Loss, love, light

Lately I’ve been thinking about loss. An anniversary of someone gone too soon has passed, and I’ve borne witness to friends experiencing devastating loss. I wish I could ease their pain, but really all I can do is recognise it and hurt with them.

I was thinking particularly of someone who lost a beloved parent, truly their best friend. There is a gap, a hole, a deep darkness in that person’s life now. In the immediate aftermath, when the grief is raw and palpable, I visualise the griever staring into the dark abyss. They shine all of their love into the darkness where once their love was mirrored and multiplied; in life it shone upon their face and glowed within their heart and soul. Now the dark hole of longing, missing and hurting sucks up the light and love that they faithfully shine into it.

All we can do is shine our love onto them from every other angle that we can; but don’t expect it to reflect back at a time like this. Hope simply that it warms their back or glances upon their cheek, and that it touches them just enough. Enough to keep them going through the dark times – until they find their own way to cope with the aching darkness and eventually redirect the light of their love to find a way forward and a way to remember and honour the one who once reflected and amplified their love so beautifully.

Why is someone beautiful to you? Have you got 5 minutes to go on a wee journey with me?

Think about someone you love, really love. Someone in your life that you adore to distraction. It could be someone living or someone that has now passed away. It could be your significant other, your child, a beloved grandparent, maybe one of your closest friends – the type that’s family in every way but blood. Thought of someone? Good.

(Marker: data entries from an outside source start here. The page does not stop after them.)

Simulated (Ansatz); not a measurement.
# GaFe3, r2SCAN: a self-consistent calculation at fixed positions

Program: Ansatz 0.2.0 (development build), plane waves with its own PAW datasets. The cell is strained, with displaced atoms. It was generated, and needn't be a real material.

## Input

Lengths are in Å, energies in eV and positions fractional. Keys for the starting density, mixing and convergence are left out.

Now, close your eyes, bring that person to mind and study the details of that face you love so much. Take your time, I’ll wait.

They’re really beautiful, aren’t they?

Now think about why they’re so beautiful. Make a list.

Maybe you brought someone to your mind’s eye that is catwalk material but I’m going to hazard a guess that the person you imagined hasn’t been approached by a modelling agency and probably never will be. The person you imagined was absolutely beautiful though, right?

What was on your list of things that made them beautiful? Was it the warmth in their eyes that reminds you that they’re one of the kindest and most thoughtful people you know? Was it the lines on their face that remind you of their contagious laugh and the way they brighten others’ lives? Maybe one of the things was an imperfection like a scar or stretch marks, something symbolic about your shared experiences or something you admire them for. Probably what you thought about was entirely different and totally personal to you.

There is an awful lot more to what makes someone beautiful than what they look like, wouldn’t you agree?

In real, every day life people become more or less beautiful to you according to who they are and how they behave. Someone you found stunningly attractive on first meeting can soon look ugly if their actions are unkind; and someone that you initially thought unattractive can become one of the most beautiful people in your eyes, maybe even someone you would bring to mind if asked to think about someone you really love. Some people happen to be utterly gorgeous inside and out, they just stay gorgeous to you or become even moreso – please don’t read this as saying aesthetically attractive people aren’t nice people, that’s certainly not what I’m saying.

I just want to plant a little seed in people’s minds to remember what real beauty is and to think twice about judging someone on appearance alone. It’s so easy to do, there is so much emphasis placed on physical appearance and unrealistic standards of beauty these days that it can become an auto-response. I find myself thinking things that I’m not proud of sometimes, but I’m trying to make a conscious effort to check myself when I do and remember that the person I’m judging is quite probably the most beautiful person in the world to someone that loves them and they’re right, not me.

Everyone is someone else’s beautiful – you are, I am and that person we just silently judged is too. We can undo the damage of harmful social norms by unjudging each other – we just have to want to. Let’s try.